It’s a world of magic realism. Because of a Certificate of Public Use running out, a toilet is legal today, illegal tomorrow, the event taking place presumably at midnight. No physical change has occurred, simply a regulation kicking in. In the UK, six is suddenly the number for legal gatherings. A family of seven becomes illicit. Darcy, a fly in fly out miner turns up at the airport with paperwork that allows a workmate standing beside him in the queue to fly across the Tasman but the same paperwork proves inadequate in his case. Different immigration officer. A headache perhaps, a relationship breaking up?  This begins a bureaucratic process that is truly Kafkaesque. Similarly, the Assange trial is pure Kafka. The go-to epidemiologist, with shocking pink hair, seems a character out of Alice in Wonderland. National’s team of ‘competent business people’ get their figures wrong. Floods, hurricanes and bush fires rage. We have entered the time of crisis. The centre will try and hold, with the margins collapsing. I video a local candidates meeting and it’s all predictable, Labour keeping things moving, Greens kindly and idealistic, NZ First full of policy, National preaching competence for recovery, the rest a bit loopy and nationalist with the anti money party having the insight of extremity. A drunk is embarrassing and no one can ask a simple question. Given the opportunity, people start raving. https://www.youtube.com/watch?v=hZER-Ss7gFg

I read a book, The mushroom at the end of the world, which posits a strange hope on the margins of precarity, as war vets, refugees and ferals gather matsutake mushrooms in the degraded pine forest of Wyoming. A complex supply train gets the mushrooms to Japan where they are a delicacy offered as gifts. The point made is that in a post human, intersectional, contaminated world, a community of outsiders can still find a rough praxis, different species interact and nurture one another and capital accumulates on the margins. I wonder whether the wilding pines are hiding this mushroom delicacy and in our lust for purity we forgot to notice.
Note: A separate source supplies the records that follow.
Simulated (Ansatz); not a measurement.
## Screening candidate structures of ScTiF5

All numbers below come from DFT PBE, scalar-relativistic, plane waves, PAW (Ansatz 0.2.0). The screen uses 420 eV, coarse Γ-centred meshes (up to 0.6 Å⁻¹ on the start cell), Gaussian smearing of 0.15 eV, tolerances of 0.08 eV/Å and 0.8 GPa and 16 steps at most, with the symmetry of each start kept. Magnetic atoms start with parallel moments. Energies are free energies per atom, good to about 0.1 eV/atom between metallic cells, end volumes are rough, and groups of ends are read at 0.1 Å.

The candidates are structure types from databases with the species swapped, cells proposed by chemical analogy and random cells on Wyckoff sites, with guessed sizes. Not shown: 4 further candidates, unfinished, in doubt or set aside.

In another book, Cassie Thornton, a feminist economist artist (that’s a mouthful) makes an interesting proposal: ‘How can we let go of what we know are false and deadly dreams of individual success within this murderous system to construct a yet unimaginable social world?’ she writes. ‘Instead of constantly risking everything to survive as individuals we might use our energy to take risks to make collective experiences of steadfast and deep solidarity where success is measured differently.’ And she is not preaching new ageism which she describes as a ‘middle class, saccharine, self congratulatory, individualistic, crypto masochistic, quasi activist rhetoric of healing, self care, pleasure, generosity and kindness.’ Not bad.

Thornton mounted an interesting dance project with dancers entering a large bank trying to find some dirt; which, if it existed, would be the only real thing in the building. A Hamburg colleague, Sybelle Peters, works with children and their wishes; one project involved the kids finding miracles in their neighbourhood – which sounds a worthwhile exercise well outside the National Standards testing regime.

Reading about these women’s work there is a sense of entering a space which is real, a space where people have taken a scalpel to the dark clouds of mystification to let through a glimmer of light.